2012.02.01 20:06 "Re: [Tiff] linking libtiff in ubuntu", by Jay Berkenbilt
[sorry if this is a duplicate...I think I accidentally bcc'ed the list last time...]
Correct. Also, be sure you are linking with -ltiff, not -llibtiff. If you wanted to know which tiff-related packages you had installed, you could run
dpkg --list '*tiff*'
since all the tiff library packages contain the word tiff in them. This isn't necessarily 100% reliable in the general case, but it would work here.

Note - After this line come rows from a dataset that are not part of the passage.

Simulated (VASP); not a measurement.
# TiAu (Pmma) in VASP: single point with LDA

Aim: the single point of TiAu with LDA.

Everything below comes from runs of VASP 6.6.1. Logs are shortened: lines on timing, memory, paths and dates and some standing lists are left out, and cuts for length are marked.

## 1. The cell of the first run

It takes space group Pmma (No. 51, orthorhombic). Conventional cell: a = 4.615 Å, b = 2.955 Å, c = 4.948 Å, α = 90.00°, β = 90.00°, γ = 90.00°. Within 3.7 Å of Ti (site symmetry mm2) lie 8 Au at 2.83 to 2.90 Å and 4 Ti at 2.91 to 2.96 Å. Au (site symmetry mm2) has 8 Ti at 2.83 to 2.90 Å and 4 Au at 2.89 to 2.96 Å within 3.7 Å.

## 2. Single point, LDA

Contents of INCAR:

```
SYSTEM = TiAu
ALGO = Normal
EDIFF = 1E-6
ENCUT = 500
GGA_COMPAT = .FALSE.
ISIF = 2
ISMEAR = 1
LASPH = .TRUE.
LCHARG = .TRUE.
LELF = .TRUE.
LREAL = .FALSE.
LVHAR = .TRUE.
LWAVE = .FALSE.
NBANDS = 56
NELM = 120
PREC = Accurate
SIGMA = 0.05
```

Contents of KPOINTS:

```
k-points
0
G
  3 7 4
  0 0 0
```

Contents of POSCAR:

On 02/01/2012 01:49 PM, christopher.schmidt@nokia.com wrote:
Note that apt-cache search is searching the packages you *could* install, not the packages that *are* installed. dpkg is the tool that shows what you have. In this case, it seems like perhaps you need to 'apt-get install libtiff4-dev' to get the development libraries on your system...
-- Chris
On Feb 1, 2012, at 1:23 PM, ext Frank Warmerdam wrote:
> On Wed, Feb 1, 2012 at 9:41 AM, Martin Alegre <tin.alegre@gmail.com> wrote:
>> Dear all,
>>>> I'm wondering, which is the correct way to link the libtiff library in >> ubuntu? I'm using g++ 4.6.0 on Ubuntu 11.04 and running the command below to
>> build the executable:
>> g++ -ggdb -ansi -std=c++0x -llibtiff ./src/color.cpp -I./inc -o
>> ./obj/color.o
>>
> Martin,
>
> On my system I see:
>
> warmerdam@gdal:~$ apt-cache search libtiff> pngtools - series of tools for PNG (Portable Network Graphics) images > libtiff-doc - TIFF manipulation and conversion documentation
> libtiff-tools - TIFF manipulation and conversion tools
> libtiff4 - Tag Image File Format (TIFF) library> libtiff4-dev - Tag Image File Format library (TIFF), development files > libtiffxx0c2 - Tag Image File Format (TIFF) library -- C++ interface
> libtiff-opengl - TIFF manipulation and conversion tools
> warmerdam@gdal:~$ ls -l /usr/include/tiffio.h
> -rw-r--r-- 1 root root 20428 2011-04-20 10:42 /usr/include/tiffio.h
>
> warmerdam@gdal:~$ cat test1.c
> #include <tiffio.h>
>
> int main(int argc, char **argv)
>
> {
> TIFF *h = TIFFOpen("utm.tif","r");
> }
> warmerdam@gdal:~$ g++ test1.c -o test1 -ltiff
>
> So you shouldn't need to do anything special. Of course you are> running into problems but I'm not sure why. Do check if tiffio.h is > in /usr/include, /usr/include/libtiff or somewhere similar.